The environmental benefit is, without a doubt, its biggest asset. When used in a fuel cell, hydrogen generates no local polluting emissions or greenhouse gases, emitting only water vapor. This makes it an indispensable tool for meeting emission reduction targets, especially in sectors that are difficult to electrify such as maritime transport, rail, and of course, road freight. It is important to note that the overall emissions balance depends on the origin of the hydrogen. Only the so-called “green hydrogen,” produced by electrolysis of water using renewable energies such as solar or wind, guarantees a completely carbon-free cycle. Therefore, the development of this technology goes hand in hand with the expansion of renewable energies to ensure its sustainability.

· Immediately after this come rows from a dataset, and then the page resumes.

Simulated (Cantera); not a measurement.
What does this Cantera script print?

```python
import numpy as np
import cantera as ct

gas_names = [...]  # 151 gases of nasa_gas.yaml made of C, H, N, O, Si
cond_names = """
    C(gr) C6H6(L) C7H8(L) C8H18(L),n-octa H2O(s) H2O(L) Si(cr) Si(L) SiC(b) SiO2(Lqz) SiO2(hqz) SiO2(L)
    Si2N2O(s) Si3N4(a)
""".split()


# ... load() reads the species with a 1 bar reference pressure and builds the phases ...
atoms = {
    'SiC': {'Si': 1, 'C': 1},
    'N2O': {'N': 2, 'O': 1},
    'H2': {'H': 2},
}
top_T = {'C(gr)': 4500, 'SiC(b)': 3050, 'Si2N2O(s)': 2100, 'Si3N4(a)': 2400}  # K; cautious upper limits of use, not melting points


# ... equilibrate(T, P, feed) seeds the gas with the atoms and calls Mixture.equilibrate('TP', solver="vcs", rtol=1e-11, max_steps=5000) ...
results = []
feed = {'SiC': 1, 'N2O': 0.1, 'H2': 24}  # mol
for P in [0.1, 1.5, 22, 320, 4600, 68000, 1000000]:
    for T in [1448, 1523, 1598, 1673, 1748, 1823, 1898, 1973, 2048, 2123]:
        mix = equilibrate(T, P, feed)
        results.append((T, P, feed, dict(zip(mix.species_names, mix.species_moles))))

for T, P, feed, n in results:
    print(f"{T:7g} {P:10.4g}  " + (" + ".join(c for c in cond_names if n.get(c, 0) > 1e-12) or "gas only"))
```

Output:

Despite its clear advantages, the adoption of hydrogen in freight transport faces logistical and infrastructure challenges reminiscent of the early years of the automobile. The network of refueling stations, known as hydrogens stations, is still very scarce and insufficient for long-distance routes, creating a vicious circle that hinders investment in fleets and vice versa. Furthermore, the large-scale production of green hydrogen requires huge amounts of renewable electricity, which poses a technical and economic challenge. Despite these obstacles, the potential is so immense that governments around the world and large corporations are betting heavily on its development, convinced that, for heavy transport, hydrogen is not just an alternative, but the key piece for a truly sustainable future.